Seattle Public Schools - the District, not the schools - is poorly governed and poorly managed. Let's not pretend otherwise. The evidence is all around us. The routine violation of policy and regular violation of state and federal law are ample evidence of poor governance. Seriously, read the auditor's reports, read the policies, or talk to the families of students with disabilities and you'll know about the culture of lawlessness in Seattle Public Schools. Governance is shredded where it exists at all. The poor management is equally obvious - there are almost no meaningful performance metrics, timelines are rarely met, inefficiencies are inadequacies are readily acknowledged, and the District is actively undoing decisions made just a few years ago.
So what are the solutions? How do we fix the governance and how do we fix the management?
Reuven Carlyle (D-Seattle 36) thinks that the solution is to pay the School Board up to $42,000 a year. What would that do? Is there some army of people who would be brilliant school board directors, people with the right skills, training, and experience, who aren't running for the office now but would if it paid $42K? Really? And would those people get elected? And what would these people do different from what the current Board directors are doing? Wouldn't the real solution be to get the current Board Directors to do those things? Is it the lack of compensation that is preventing the current Board from doing those things?

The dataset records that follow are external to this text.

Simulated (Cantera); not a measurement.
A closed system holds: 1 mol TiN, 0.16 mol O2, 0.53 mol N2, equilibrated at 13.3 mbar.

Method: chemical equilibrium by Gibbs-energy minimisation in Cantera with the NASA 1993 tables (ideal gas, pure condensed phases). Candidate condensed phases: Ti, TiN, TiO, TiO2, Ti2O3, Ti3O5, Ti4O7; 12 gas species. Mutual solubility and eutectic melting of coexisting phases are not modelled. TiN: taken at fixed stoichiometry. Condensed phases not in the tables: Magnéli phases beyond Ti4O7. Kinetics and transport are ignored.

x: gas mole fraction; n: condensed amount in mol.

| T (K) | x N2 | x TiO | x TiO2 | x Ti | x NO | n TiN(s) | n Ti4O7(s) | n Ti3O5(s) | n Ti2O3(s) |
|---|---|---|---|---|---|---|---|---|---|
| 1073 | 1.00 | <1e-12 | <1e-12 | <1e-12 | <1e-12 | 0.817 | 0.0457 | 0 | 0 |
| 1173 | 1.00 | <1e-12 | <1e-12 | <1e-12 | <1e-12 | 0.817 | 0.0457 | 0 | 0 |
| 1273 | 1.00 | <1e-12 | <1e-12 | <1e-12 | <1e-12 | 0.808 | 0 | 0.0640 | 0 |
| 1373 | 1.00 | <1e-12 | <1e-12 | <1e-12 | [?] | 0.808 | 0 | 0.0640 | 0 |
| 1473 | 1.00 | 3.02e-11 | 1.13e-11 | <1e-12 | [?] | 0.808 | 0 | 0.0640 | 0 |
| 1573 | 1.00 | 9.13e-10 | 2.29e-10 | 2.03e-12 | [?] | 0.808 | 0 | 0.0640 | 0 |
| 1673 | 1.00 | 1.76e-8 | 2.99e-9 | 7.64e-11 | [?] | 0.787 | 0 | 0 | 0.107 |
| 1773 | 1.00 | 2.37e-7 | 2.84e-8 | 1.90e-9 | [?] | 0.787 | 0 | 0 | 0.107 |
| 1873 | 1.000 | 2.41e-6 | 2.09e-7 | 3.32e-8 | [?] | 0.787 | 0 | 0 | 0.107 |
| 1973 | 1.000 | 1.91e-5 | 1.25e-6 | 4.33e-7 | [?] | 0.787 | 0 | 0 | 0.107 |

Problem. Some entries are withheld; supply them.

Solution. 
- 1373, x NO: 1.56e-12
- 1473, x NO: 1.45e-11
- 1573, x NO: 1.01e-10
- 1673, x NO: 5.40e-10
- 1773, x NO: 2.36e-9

If the Board is overworked - and they are - the solution is not to pay them but to provide them with some support staff. They should have at least one person working for them - not for the superintendent - who can independently gather data. They should have at least one person working for them to help them with community engagement - to help them with to respond to their emails and such. They should have at least one person working for them to help them with policy. Right now they have no independent data - all they know is what the superintendent tells them. Right now they cannot and do not respond to constituents - they have the worst community engagement of anyone in the District. Right now they don't write policy - the staff writes it. That's so wrong. Just as the Board shouldn't trespass on the superintendent's areas of responsibility - administration and management - the superintendent and staff shouldn't trespass on the Board's area of responsibility - policy and governance.
Another thing that the Board should do to reduce their workload would be to stop involving themselves in administration and management. I wouldn't call it micro-management; it's more like kibbitzing. When they review the motions that come before them to approve decisions made by the superintendent they debate whether the decisions are good or not. That's not their job and that shouldn't be their focus. Remember, they are not supposed to get involved in management and administration but to busy themselves with policy and governance. They should debate, instead, whether the decision is consistent with District policy and state and federal law. So what we see is a funhouse mirror version of Board activity in which they ask, think, and talk about all of the things that they should steer clear of and they totally neglect the very things that they should make their focus.
Then comes the hard part. The Board will have to vote against decisions that were not made in accordance with policy - no matter how much they like the decision and no matter how urgent the motion - and they will have to vote to approve decisions that comply with policy and law - no matter how much they hate the decision. They will have to do their duty and hold the superintendent and the staff accountable - publicly and transparently.
Much more difficult is the question of how to fix the management of the District. I believe that the correction of the governance practices will help fix the management and administration. It may even have enough leverage to achieve that flip on its own.
Institutional culture flows down from the top, and the Board is the top of the District. They have a significant role in setting the culture. Their lax practices and refusal to provide accountability have founded the culture of lawlessness and the culture of no accountability in the District. If they started to insist upon compliance then they would foster a culture of compliance. If they started holding the superintendent and the senior staff accountable they would foster a culture of accountability. It would trickle down. The superintendent and the senior staff would pick it up and they would relay it down their chains of authority.
When the Board demands compliance and accountability from the superintendent, the superintendent will have to demand them from his staff. Think of that work session when the Board did their management oversight of Teaching and Learning in which it was revealed that there have never been any program evaluations of advanced learning programs. That should have been a significant moment. That should have resulted in some very harsh and plain talk about what will be done, when it it will be done, and who will do it. Instead, the Board just kind of shrugged their shoulders and turned the page. When Director Martin-Morris asked "What is Spectrum?" he should have stuck with the question until he got an answer. He didn't. The Board directors - individually - expressed some vague and easily dismissed mumbles of concern. That was ineffective. They should have set some clear expectations. That's how a properly functioning Board can make a positive impact on management and administration without ranging beyond policy and governance.
The current Board Directors are capable of doing these things. They are decisive and effective in their personal and professional lives outside of their Board role. But they are caught is a web of expectations for board inaction set by the existing dysfunctional culture and a lot of very, very bad legacy ideas and practices. They need to break free of those bad habits. They need to take a fresh approach to their duties. To do them rather than to allow themselves to be carried forward by the momentum of other people's actions. They float along like a leaf in the stream; they need to dip an oar in the water and do some work.